Some members of the striking university-based unions have confirmed that the Nigerian government has imposed a “no work, no pay” policy on the striking lecturers.
Recall that Federal Government-owned universities in the country have been closed down as a result of the strike embarked by four unions – the Academic Staff Union of Universities (ASUU), Senior Staff Association of Nigerian Universities (SSANU), Non-Academic Staff Union of Allied Educational Institutions, and the National Association of Academic Technologists (NAAT)
ASUU had embarked on a four week warning strike on February 14 which was extended at its expiration, following the alleged failure of government to address the contentious issues that led to the strike.
In March, the Joint Action Committee (JAC), comprising the Non-Academic Staff Union of Allied and Educational Institution (NASU), and the Senior Staff Association of Nigerian Universities (SSANU) declared a two week warning strike, within the same month and it was also extended, while the National Association of Academic Technologists (NAAT), declared its own two weeks warning strike the same month.

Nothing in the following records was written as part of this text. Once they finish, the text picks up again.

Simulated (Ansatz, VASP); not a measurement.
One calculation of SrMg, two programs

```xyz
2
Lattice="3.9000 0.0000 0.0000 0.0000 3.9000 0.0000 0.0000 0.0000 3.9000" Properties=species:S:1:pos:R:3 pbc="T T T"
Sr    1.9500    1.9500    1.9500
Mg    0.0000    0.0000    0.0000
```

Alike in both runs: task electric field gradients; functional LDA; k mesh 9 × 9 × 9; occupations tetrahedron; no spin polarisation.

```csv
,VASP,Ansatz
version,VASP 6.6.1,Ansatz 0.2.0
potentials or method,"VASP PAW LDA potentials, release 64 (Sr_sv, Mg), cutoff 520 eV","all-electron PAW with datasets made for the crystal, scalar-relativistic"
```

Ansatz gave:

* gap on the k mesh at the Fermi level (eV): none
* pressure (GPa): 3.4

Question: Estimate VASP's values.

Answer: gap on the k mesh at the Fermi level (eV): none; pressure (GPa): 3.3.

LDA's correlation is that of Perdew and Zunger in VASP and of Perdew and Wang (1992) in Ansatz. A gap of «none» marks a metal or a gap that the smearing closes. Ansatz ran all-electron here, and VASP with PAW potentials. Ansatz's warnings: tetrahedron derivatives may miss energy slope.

Confirming this, the zonal coordinator of the ASUU, Abuja zone, Dr. Salahu Mohammed Lawal, said their members have been denied salaries.
Our members were denied their salary. We are not surprised being a game plan to weaken and break our ranks.
On his part, the Chairman of ASUU, University of Calabar (UniCal) branch, Dr John Edor said “It is true that the government imposed the no work no pay policy on the striking workers,” even though he did not give the details of the payment crisis.
Earlier, the president of NAAT, Ibeji Nwokoma also confirmed that members of his union were not paid their full March salaries.
Nwokoma also accused the federal government of ignoring all the notices and letters sent with the hope of addressing some of the issues faced by the union.
Instead of the Nigerian government inviting the striking workers to dialogue on the matter, it went ahead to implement its ‘no work, no pay’ policy.